Tom Moody has picked out Temba Bavuma as a driving reason for South Africa's elimination from the World T20, highlighting the batter's poor run of form in the tournament. He went on to compare the Proteas skipper to Aaron Finch, stating such deficits in the top order can dictate a team's fortune.

South Africa's shock elimination from the World T20 has brought the Proteas under heavy scrutiny, especially their opener Temba Bavuma. The 32-year-old managed just 70 runs in five matches at the event, with a high score of 36 against Pakistan. In fact, throughout 2022, the South African skipper has only accumulated 134 runs at an average of 13.40 and a strike rate below 100. Only in three of his 12 innings has he managed to score more than 10 runs, raising questions over his place in the team with the likes of Reeza Hendricks available in the squad.  

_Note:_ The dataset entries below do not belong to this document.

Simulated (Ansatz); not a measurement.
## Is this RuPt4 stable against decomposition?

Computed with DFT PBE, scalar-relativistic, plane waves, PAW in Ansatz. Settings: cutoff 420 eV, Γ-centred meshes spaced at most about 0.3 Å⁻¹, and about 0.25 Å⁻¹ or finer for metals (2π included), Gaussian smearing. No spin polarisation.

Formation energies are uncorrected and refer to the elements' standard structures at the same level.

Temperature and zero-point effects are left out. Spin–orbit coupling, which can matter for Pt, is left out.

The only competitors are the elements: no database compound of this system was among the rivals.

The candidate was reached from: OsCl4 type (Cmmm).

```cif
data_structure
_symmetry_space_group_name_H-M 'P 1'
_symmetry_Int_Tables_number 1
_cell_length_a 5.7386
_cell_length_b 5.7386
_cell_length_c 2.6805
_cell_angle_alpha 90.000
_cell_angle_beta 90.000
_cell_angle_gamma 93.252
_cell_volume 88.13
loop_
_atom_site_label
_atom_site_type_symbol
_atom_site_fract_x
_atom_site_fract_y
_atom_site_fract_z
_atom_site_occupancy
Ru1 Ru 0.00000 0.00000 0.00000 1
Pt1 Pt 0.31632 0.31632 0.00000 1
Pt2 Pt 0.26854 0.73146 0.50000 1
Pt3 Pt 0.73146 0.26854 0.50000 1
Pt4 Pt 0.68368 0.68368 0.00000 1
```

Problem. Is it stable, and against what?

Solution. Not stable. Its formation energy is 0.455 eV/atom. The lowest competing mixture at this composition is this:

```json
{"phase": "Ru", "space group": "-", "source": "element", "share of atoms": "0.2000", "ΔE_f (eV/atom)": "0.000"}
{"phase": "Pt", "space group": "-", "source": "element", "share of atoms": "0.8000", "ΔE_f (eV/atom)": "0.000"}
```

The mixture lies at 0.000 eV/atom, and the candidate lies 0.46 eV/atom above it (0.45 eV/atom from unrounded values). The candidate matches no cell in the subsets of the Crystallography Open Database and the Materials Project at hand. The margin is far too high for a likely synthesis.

"Without a doubt. That's [Bavuma's form] the elephant in the room. There are better-form players for this format sitting on the bench that should be playing on that side. That will be a discussion, that has to be a discussion in South Africa's review because you cannot afford to carry key personnel. Particularly at the top of the order. That is the critical point," Tom Moody said of the batter on ESPN Cricinfo following the Rainbow nation's loss to the Netherlands.

The fact that Bavuma is the captain of the team makes it an interesting scenario for the board, given that the opener's exclusion from the squad can hugely affect morale. However, South Africa are not the only team suffering from such a dilemma with hosts Australia also under the radar in the wake of a string of poor returns from skipper Aaron Finch that played a role in their Super 12s elimination.

"They [Australia] had a similar issue. Once you have one wheel that's not spinning like it should be spinning, it affects the direction you all go as a unit. That's what was happening with South Africa. The rest were sort of covering up for a clear deficiency up top," Moody highlighted.

"We totally respect their situation and what they're achieving and you have to admire everything that's happening. But there's another way you can make up to be more effective with what's happening at the top of the order," he added.